Question

I am using git on Windows 7 via msysgit. An issue that has been causing me a lot of grief lately is that as soon as I switch to certain branches, git thinks that some files have been changed and then I can do nothing to make it stop thinking those files have changed.

The steps to reproduce in my case (which might not be relevant to everybody) are as follows:

  1. Checkout the master branch.
  2. Checkout the pristine-3.7 branch.
  3. Checkout the pristine-3.8 branch.
  4. Checkout the pristine-3.9 branch.

At this point, git starts to assume that files have changed.

For example, here's a screenshot of a git diff output.

git diff output

Here's the diff output for the same file using Beyond Compare in Hex mode.

enter image description here

And finally, the git status output!

enter image description here

What's going on?

Update to the question:

A possible solution is to commit the changes locally and then to delete that commit without putting the changes in the commit back into the working state. How is that done?

Was it helpful?

Solution

I have this problem constantly - the only thing that works is:

git rm --cached -r . > /dev/null # redirect if output is huge
git reset --hard

but make sure you have no changes you want to keep

See git line endings - can't stash, reset and now can't rebase over spurious line endings commit

Someone must make a example repo that exhibits this behavior and post it to the git tracker - this is a bug (in the sense that git reset --hard and co should work immediately)

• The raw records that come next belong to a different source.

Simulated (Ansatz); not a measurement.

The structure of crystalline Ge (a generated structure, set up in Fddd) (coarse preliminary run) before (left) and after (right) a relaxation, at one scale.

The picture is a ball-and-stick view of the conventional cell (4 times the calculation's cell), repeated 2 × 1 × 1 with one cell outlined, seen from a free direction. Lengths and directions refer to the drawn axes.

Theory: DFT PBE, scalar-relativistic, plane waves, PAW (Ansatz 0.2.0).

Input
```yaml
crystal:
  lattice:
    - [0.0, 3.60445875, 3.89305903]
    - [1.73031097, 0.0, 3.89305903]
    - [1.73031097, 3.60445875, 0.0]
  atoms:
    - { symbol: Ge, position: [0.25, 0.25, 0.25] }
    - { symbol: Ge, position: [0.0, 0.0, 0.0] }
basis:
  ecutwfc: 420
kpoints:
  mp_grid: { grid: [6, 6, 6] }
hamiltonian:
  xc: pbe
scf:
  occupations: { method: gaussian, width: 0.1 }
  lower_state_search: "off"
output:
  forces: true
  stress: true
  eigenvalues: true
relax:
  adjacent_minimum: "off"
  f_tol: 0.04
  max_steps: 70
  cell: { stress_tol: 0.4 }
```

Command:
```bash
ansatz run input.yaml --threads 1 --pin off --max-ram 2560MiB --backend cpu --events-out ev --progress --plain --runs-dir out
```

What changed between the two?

EDIT: make sure you have read the required reading and set up a .gitattributes file

OTHER TIPS

Sounds like autocrlf issue. In addition, you might have smudge and clean filters enabled with a custom implementation that is causing issues.

I'd suggest doing

git diff --raw master pristine-3.9 -- packages/fop-10/lib
git diff --raw pristine-3.7 pristine-3.9 -- packages/fop-10/lib

and inspecting the results. Rest assured that git does save the binary contents and the saved binary contents matches the SHA-1 of the tip of the branch. However, the binary contents may not match the working directory binary contents if you use some features (e.g. autocrlf or smudge). The autocrlf is more prone to cause issues for Windows users because Windows users still suffer from a historical Microsoft decision to use two byte code for a single line feed instead of a single byte code used in historical UNIX compatible systems and Machintosh OS.